Negotiations aimed at reaching a major settlement in the nation's opioid litigation reached an impasse Friday.
Key differences were between state attorneys general and lawyers representing local governments, rather than with the drugmakers and distributors they are suing.
One of the negotiators, North Carolina Attorney General Josh Stein, said late Friday that local governments did not accept a deal worth $48 billion in cash, treatment drugs and services.
"We're disappointed that the cities and counties refused to go along with that deal," he said during a news conference in Cleveland after talks under the watch of a federal judge had ended for the day. "This would have helped the entire nation, not just a few counties, not just a few cities."
Stein and attorneys general for Pennsylvania, Tennessee and Texas led the talks on behalf of the states. They said going to trial would mean that the first local governments to win cases would get relief, rather than having money and treatment drugs distributed equitably across the country.
Paul Farrell, a lead lawyer for the local governments, told The Associated Press that one hang-up was the states' desire to be in charge of dividing the money. They said that the deal would provide free Suboxone, a drug used to treat opioid addiction, across the country.
State and local governments have been at odds for during the litigation. Ohio's attorney general even tried to get the federal trial put on hold, arguing the state's claims in state court should go first.
Earlier in the day, another of the lead lawyers, Paul Hanly, told The Washington Post that the drugmakers Teva and Johnson & Johnson as well as the distributors AmerisourceBergen, Cardinal Health and McKesson were not willing to increase their offer.
In a statement, the lead lawyers for the local governments said their goal with a settlement would be one that would ensure "these resources will be directed exclusively toward efforts to abate the opioid epidemic."
Talks can continue, but opening statements are scheduled for Monday in the first federal trial over the opioid epidemic, which has contributed to the deaths of 400,000 Americans over the past two decades.
"When the first day of trial starts Monday, we look forward to sharing the facts — and the facts will show that opioid makers and distributors conspired to create and benefit from the worst public health crisis in decades," the lawyers said.
In a statement, Cardinal Health expressed disappointment.
"The attorneys general and the distributors reached common ground. We worked hard all day and into the evening to find a path forward, for everyone. Unfortunately, some parties to this litigation, and their lawyers, would not agree," the company said. "Those parties asked for more, and we dug deep. They would not accept our good faith efforts."

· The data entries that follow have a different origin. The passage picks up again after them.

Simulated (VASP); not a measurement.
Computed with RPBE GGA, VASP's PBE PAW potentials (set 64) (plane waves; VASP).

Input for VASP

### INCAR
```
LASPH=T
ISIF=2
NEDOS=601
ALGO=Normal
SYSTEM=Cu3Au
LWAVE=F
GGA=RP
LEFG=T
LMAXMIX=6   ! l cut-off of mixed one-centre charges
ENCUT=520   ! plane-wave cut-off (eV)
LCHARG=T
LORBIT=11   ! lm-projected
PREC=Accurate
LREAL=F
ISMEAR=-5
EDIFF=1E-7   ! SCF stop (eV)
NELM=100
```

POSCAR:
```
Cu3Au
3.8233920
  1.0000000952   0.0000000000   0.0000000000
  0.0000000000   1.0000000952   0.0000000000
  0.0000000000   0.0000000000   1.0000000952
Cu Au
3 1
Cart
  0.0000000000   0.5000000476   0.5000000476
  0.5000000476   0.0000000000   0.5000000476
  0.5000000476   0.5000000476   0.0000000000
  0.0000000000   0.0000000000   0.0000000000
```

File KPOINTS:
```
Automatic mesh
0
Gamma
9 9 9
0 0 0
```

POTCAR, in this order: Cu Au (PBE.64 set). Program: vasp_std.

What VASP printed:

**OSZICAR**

That trial involves claims by two Ohio counties, but it's considered a test case for similar lawsuits from governments across the country. The defendants in the case are Teva, the three major distributors, the smaller distributor Henry Schein, and Walgreens.
Johnson & Johnson previously settled with the two counties. Three other manufacturers also settled with the counties and another, OxyContin maker Purdue, is attempting to reach a deal to end all its lawsuits through bankruptcy court; on that, about half the states and many local governments oppose accepting the offer as it stands.
U.S. District Court Judge Dan Polster has said he wants the parties to strike a settlement in such a way that it would make a real difference in resolving the crisis. He invited state attorneys general to participate in the negotiations even though their lawsuits against the industry were filed in state courts.